Harvard Mark I

The IBM Automatic Sequence Controlled Calculator (ASCC), called the Mark I by Harvard University,[1] was an electro-mechanical computer.

The electromechanical ASCC was devised by Howard H. Aiken, built at IBM and shipped to Harvard in February 1944. It began computations for the U.S. Navy Bureau of Ships in May and was officially presented to the university on August 7, 1944.

Contents

Design and construction

The ASCC was built from switches, relays, rotating shafts, and clutches. It used 765,000 components and hundreds of miles of wire, comprising a volume of 51 feet (16 m) in length, eight feet (2.4 m) in height, and two feet (~61 cm) deep. It had a weight of about 10,000 pounds (4500 kg). The basic calculating units had to be synchronized mechanically, so they were run by a 50-foot (~15.5 m) shaft driven by a five-horsepower (4 kW) electric motor. From the IBM Archives:

The Automatic Sequence Controlled Calculator (Harvard Mark I) was the first operating machine that could execute long computations automatically. A project conceived by Harvard University's Dr. Howard Aiken, the Mark I was built by IBM engineers in Endicott, N.Y. A steel frame 51 feet (16 m) long and eight feet high held the calculator, which consisted of an interlocking panel of small gears, counters, switches and control circuits, all only a few inches in depth. The ASCC used 500 miles (800 km) of wire with three million connections, 3,500 multipole relays with 35,000 contacts, 2,225 counters, 1,464 tenpole switches and tiers of 72 adding machines, each with 23 significant numbers. It was the industry's largest electromechanical calculator.[2]
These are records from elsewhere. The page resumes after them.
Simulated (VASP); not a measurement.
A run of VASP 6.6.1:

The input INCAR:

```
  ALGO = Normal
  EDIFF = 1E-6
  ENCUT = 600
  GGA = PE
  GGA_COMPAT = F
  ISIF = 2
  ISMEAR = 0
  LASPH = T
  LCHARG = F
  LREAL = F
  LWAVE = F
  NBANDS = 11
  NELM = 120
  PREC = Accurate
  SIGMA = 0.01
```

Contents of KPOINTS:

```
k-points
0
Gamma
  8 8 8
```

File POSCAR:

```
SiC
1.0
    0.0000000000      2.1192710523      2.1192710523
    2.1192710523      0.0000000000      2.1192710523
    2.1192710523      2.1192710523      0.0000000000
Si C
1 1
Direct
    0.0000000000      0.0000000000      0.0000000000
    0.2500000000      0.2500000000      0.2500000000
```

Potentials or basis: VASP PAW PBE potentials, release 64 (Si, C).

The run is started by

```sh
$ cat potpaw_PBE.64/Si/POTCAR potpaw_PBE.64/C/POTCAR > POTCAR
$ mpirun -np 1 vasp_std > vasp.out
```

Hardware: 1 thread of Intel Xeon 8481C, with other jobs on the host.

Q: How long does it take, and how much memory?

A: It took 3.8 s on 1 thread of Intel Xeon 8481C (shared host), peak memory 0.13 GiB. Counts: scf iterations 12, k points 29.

The enclosure for the Mark I was designed by futuristic American industrial designer Norman Bel Geddes. Aiken considered the elaborate case to be a waste of resources, since computing power was in high demand during the war and the funds ($50,000 or more according to Grace Hopper) could have been used to build additional computer equipment.[3]

Operation

The Mark I had 60 sets of 24 switches for manual data entry and could store 72 numbers, each 23 decimal digits long.[4] It could do three additions or subtractions in a second. A multiplication took six seconds, a division took 15.3 seconds, and a logarithm or a trigonometric function took over one minute.

The Mark I read its instructions from a 24 channel punched paper tape and executed the current instruction and then read in the next one. It had no conditional branch instruction. This meant that complex programs had to be physically long. A loop was accomplished by joining the end of the paper tape containing the program back to the beginning of the tape (literally creating a loop). This separation of data and instructions is known as the Harvard architecture (although the exact nature of this separation that makes a machine Harvard, rather than Von Neumann, has been obscured with the passage of time, see Modified Harvard architecture). The first programmers of the Mark I were computing pioneers Richard Milton Block, Robert Campbell, and Grace Hopper.[5]

Instruction format

The 24 channels of the input tape were divided into 3 fields of 8 channels. Each accumulator, each set of switches, and the registers associated with the input, output, and arithmetic units were assigned a unique identifying index number. These numbers were represented in binary on the control tape. The first field was the binary index of the result of the operation and the second, the source datum for the operation. The third field was a code for the operation to be performed.[4]

Aiken and IBM

Aiken published a press release announcing the Mark I listing himself as the sole "inventor". James W. Bryce was the only IBM person mentioned, even though several IBM engineers including Clair Lake and Frank Hamilton had helped to build various elements. Thomas J. Watson was enraged, and only reluctantly attended the dedication ceremony on August 7, 1944.[6] [7] Aiken, in turn, decided to build further machines without IBM's help, and the ASCC came to be generally known as the Harvard Mark I. IBM went on to build the Selective Sequence Electronic Calculator (SSEC) to both test new technology and provide more publicity for the company.[6]

Successors

The Mark I was followed by the Harvard Mark II (1947 or 1948), Mark III/ADEC (September 1949), and Harvard Mark IV (1952) – all the work of Aiken. The Mark II was an improvement over the Mark I, but it also used electromechanical relays. The Mark III used mostly electronic components, using vacuum tubes and crystal diodes, and the Mark IV was all-electronic, using solid state components. The Mark III and Mark IV used magnetic drum memory and the Mark IV also had magnetic core memory. The Mark II and Mark III went to the US Navy base at Dahlgren, Virginia. The Mark IV was built for the US Air Force, but it stayed at Harvard.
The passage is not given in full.